What is SHENZHEN I/O?
In the game, you get a job working for an electronics company building and programming components. Why would you play a game about being at work? I'm not 100% sure (particularly since it includes things like undocumented instructions -- something that seems a little too real). But you should give it a try.
I'll start by saying that I'm not a hardware person. I haven't fiddled with IoT devices or Arduino, Raspberry Pi, or other electronics. I've always been interested in hardware, but I haven't taken the time to pursue it seriously. (It might be time to get the Snap Circuits back out.) This game let me get a taste of what it's like in that world.
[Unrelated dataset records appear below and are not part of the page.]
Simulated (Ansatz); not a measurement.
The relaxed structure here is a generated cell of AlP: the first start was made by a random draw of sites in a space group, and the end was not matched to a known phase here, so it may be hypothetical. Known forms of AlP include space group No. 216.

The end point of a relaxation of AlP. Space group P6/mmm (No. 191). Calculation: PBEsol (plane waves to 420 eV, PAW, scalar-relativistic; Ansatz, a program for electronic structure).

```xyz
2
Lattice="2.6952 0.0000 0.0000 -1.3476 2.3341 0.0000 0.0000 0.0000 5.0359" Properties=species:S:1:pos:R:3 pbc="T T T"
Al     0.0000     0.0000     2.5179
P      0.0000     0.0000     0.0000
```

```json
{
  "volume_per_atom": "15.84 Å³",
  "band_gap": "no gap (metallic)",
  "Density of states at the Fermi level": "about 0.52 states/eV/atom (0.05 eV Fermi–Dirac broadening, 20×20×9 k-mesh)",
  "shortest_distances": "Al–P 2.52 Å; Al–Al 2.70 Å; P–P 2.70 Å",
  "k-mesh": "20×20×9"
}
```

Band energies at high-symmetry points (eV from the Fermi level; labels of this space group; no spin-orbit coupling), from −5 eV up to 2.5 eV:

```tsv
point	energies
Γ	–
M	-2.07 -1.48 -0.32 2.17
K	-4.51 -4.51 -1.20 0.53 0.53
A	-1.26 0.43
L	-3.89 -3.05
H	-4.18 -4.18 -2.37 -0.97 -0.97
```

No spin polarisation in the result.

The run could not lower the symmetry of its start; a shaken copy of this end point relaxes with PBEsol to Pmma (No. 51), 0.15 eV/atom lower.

You're given various tasks that consist of inputs and outputs. It's your job to put the stuff in the middle. Here's one of the early scenarios (that I already completed):
This is a simple score keeper. When the "point" input is fired, then you add 1 to the score. When the "foul" input is fired, you subtract 2 from the score (but it can't go below zero).
A Simple Program
You connect things using programmable modules, like this one:
The programming is through a limited set of instructions that is similar to assembly language. I've done a little hobby programming with assembly using the x86 instruction set, so these ideas weren't completely new to me.
To walk through this program...
- teq 100 p1
"teq" is "test equal", so this compares the value 100 with the input on p1 (which is connected to the "point" input). This value will be either 100 (button pushed) or 0 (button not pushed).
- + add 1
The "+" denotes that this line is only run if the test on the previous line is "true". (You can also have a "-" to run if "false"; this creates if/else structures.) The "add 1" will add one to the accumulator register (the "acc" on the screen). The accumulator will keep track of the current score.
- teq 100 p0
Similar to the first line, but this checks to see if the "foul" button is pressed.
- + sub 2
If there is a foul, then subtract two from the accumulator
- tlt acc 0
"tlt" is "test less than", so this checks to see if the accumulator value is less than 0.
- + mov 0 acc
"mov" will "move" the value of 0 into the accumulator. So if the accumulator is less than 0, it gets reset to 0.
- mov acc x3
Moves the value in the accumulator to the x3 output. This is hooked up to the LCD and shows the running score.
- slp 1
"slp" is "sleep". So this sleeps for 1 cycle. The program starts running over again at the next cycle.
Does It Work?
There is a verification section to check if the program is working:
This shows the inputs (point and foul) and the outputs (display). The inputs show the values changing between 0 and 100, and the display shows the expected output. If the output does not match, then the verification fails.
To help with debugging, there is the "Step" button which will pause after each line of code and the "Advance" button which will pause after the cycle is complete. You can also set breakpoints. This way you can inspect the values of the registers and otherwise see how the program behaves.
There is a certain amount of accomplishment in getting something to work, but there is also a challenge of being efficient. For example, the module above costs ¥5. But there is a simpler module that only costs ¥3 that we can use:
This module has a smaller number of I/O ports (4 instead of 6), but it has the 3 we need for this implementation. In addition, it allows for fewer lines of code (9 instead of 15). But since we have 8 lines of code, it fits fine here.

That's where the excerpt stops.